Because the FDA has not yet acted on the IOM report, Walmart -- like other retailers -- is jumping the gun in doing its own thing. Its thing, however, is a substantial improvement over the Facts Up Front scheme put in place by the Grocery Manufacturers Association and Food Marketing Institute.

In general, strict nutrition criteria for salt, sugar, and saturated fat exclude most supermarket products.

Walmart's criteria are pretty strict. They exclude 80 percent of Great Value products.

In the cereal category, for example, only these Great Value items qualify:

  • Extra Raisin Bran Cereal
  • Raisin Bran
  • Bran Flakes
  • Crunchy Oat Squares
  • Frosted Shredded Wheat
  • Crunchy Nugget Cereal
  • Toasted Wholegrain Oat Cereal

But these Great Value cereals do not:

  • Cocoa Cool Cereal
  • Cinnamon Crunchy Oat Squares Cereal
  • Apple Blasts Cereal
  • Sugar Frosted Flakes Cereal
  • Toasted Corn Cereal
  • Crisp Rice Cereal
  • Fruit Spins Cereal
  • Fruity Puffs Cereal
  • Crunchy Honey Oats Cereal
  • Vanilla Almond Awake Cereal

OK, but I wish the company had waited for the FDA to decide on a plan for FOP labeling (and I wish the FDA would get busy on that plan).

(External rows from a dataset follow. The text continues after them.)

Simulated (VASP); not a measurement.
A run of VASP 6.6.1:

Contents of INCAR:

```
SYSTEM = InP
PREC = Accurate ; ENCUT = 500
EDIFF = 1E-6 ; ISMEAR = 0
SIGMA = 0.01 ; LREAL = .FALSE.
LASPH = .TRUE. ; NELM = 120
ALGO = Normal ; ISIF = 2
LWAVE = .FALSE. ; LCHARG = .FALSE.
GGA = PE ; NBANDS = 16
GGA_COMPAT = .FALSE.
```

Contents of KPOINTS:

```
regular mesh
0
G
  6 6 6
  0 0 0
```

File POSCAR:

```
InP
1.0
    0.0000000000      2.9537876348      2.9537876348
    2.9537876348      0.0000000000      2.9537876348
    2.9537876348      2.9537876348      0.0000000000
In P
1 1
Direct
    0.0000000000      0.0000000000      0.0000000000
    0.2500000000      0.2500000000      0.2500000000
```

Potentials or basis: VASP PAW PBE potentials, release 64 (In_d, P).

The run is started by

All of these schemes are ways to avoid putting negative information on package labels. No seller or retailer wants a red traffic light -- "don't buy me" -- on its products, especially because research shows that stop signals work. Customers tend not to buy products marked with red traffic lights.

The IOM report concluded that negatives ("don't buy") worked better than positives ("buy me") in guiding consumer choice. A more recent study confirms that finding.

Companies much prefer green-light systems like the one Walmart is doing.

The Walmart press release explains:

Walmart moms are telling us they want to make healthier choices for their families, but need help deciphering all the claims and information already displayed on products.... Our 'Great For You' icon provides customers with an easy way to quickly identify healthier food choices ... this simple tool encourages families to have a healthier diet.

But does it? Will Walmart customers buy more of the items marked with the logo instead of the other kinds? The company says it is doing the research. Will customers who buy products with the logo be healthier as a result?

I can't wait to find out.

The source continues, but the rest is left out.